Institute Faculty 2023
Principal Faculty
Joshua Brown is professor of history emeritus and former executive director of the American Social History Project at the Graduate Center, CUNY. He is a noted scholar of visual culture in U.S. history, and author of Beyond the Lines: Pictorial Reporting, Everyday Life, and the Crisis of Gilded Age America (2002), and co-author of Forever Free: The Story of Emancipation and Reconstruction (2005). He is currently working on a study of Civil War visual culture for which he received a Guggenheim Fellowship. Brown will lecture on the illustrated press and political cartoons and participate throughout the institute.
Sarah Burns is the Ruth N. Halls Professor of the History of Art (emerita) at Indiana University. She is a leading scholar of nineteenth-century American art and popular culture, and author of award-winning studies, including Painting the Dark Side: Art and the Gothic Imagination in Nineteenth-Century America (2004) and Inventing the Modern Artist: Art and Culture in Gilded Age America (1996), and is co-editor of American Art to 1900: A Documentary History (2009). Burns will be the lead art historian throughout the institute.
Gregory Downs is professor of history at the University of California, Davis. He is author of Declarations of Dependence: The Civil War, Reconstruction, and the Transformation of American Popular Politics (2011), After Appomattox: Military Occupation and the Ends of War (2015), and The Second American Revolution: The Civil War-era Struggle over Cuba and the Rebirth of the American Republic (2019), and co-editor of The World the Civil War Made (2015). Recipient of anACLS Digital Innovation Fellowship, he also co-wrote the National Park Service’s Theme Study on Reconstruction. Downs will be the institute’s primary faculty resource on the Civil War and Reconstruction.

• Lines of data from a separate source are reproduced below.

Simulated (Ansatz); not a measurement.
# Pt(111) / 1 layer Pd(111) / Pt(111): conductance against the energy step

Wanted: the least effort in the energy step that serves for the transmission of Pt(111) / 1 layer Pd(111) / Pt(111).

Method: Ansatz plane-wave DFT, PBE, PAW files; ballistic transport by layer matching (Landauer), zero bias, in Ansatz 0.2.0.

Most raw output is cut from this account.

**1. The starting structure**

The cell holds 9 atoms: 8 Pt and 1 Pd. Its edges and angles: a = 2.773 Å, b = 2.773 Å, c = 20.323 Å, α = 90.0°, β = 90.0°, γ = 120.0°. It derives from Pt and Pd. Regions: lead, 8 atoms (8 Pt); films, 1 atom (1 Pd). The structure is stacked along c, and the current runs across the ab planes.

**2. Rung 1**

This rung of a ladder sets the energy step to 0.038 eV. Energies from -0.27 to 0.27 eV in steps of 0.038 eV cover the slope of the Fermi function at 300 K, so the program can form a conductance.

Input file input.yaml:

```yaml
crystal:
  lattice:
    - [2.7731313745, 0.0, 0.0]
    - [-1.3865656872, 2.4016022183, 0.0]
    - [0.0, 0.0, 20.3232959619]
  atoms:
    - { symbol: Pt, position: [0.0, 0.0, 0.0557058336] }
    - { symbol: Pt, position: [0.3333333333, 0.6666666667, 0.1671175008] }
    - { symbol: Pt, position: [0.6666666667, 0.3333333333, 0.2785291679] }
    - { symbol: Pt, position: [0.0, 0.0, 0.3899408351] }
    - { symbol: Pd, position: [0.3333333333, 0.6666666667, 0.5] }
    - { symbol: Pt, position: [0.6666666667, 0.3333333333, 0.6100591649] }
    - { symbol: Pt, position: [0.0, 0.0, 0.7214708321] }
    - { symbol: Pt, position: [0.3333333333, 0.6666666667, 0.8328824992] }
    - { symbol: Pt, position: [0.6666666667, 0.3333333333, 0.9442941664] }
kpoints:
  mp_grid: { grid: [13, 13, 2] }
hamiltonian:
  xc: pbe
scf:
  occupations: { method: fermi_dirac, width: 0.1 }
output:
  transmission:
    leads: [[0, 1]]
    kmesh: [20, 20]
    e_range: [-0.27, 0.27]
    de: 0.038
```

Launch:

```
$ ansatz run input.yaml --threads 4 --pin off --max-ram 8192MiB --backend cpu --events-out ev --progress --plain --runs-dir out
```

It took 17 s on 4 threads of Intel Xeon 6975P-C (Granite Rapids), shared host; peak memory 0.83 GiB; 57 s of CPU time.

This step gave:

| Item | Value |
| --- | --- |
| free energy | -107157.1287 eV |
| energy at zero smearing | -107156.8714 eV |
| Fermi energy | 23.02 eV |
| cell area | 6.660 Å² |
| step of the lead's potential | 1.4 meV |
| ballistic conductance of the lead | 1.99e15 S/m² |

Visiting Lecturers and Session Leaders
Louise Bernard is the director of the Museum of the Obama Presidential Center. She was director of exhibitions at the New York Public Library, and previously a senior content developer and interpretive planner in the New York office of the museum design firm Ralph Appelbaum Associates, where she worked on the development of the National Museum of African American History and Culture, along with other international projects. Bernard will discuss exhibitions and memorials about slavery, emancipation, Reconstruction, and Jim Crow.
Matthew Fox-Amato is assistant professor of history at the University of Idaho. He is author of Exposing Slavery: Photography, Human Bondage, and the Birth of Modern Visual Politics in America (1919). He is the recipient of numerous fellowships and honors, including the McNeil Center for Early American Studies Zuckerman Prize. He is currently working on projects about the visual culture of the presidency and iconoclasm in the Civil War era. Fox-Amato will lecture on photography, slavery and antislavery.
Turkiya Lowe is National Park Service national chief historian. Previously, she was NPS chief historian for the southeast region, managing history and cultural anthropology programs for 67 national parks, and earlier served as regional program manager for the National Underground Railroad Network to Freedom Program. Lowe will discuss recent and proposed exhibitions and memorials about slavery, Emancipation, Reconstruction, and Jim Crow.
Susan Schulten is professor and chair of the history department at the University of Denver. She is author of A History of America in 100 Maps (2018), the award-winning Mapping the Nation: History and Cartography in Nineteenth-Century America (2012) and The Geographical Imagination in America, 1880-1950 (2002). Schulten will lecture on the mapping of the Civil War and the Civil War West.
Scott Manning Stevens is associate professor and director of Native American and indigenous studies at Syracuse University. He is co-author of Art of the American West: The Haub Family Collection at the Tacoma Art Museum (2014), and Home Front: Daily Life in the Civil War North (2013), and co-editor of Why You Can't Teach United States History without American Indians (2015). Stevens will discuss the visualization of Indian resistance in the Civil War era.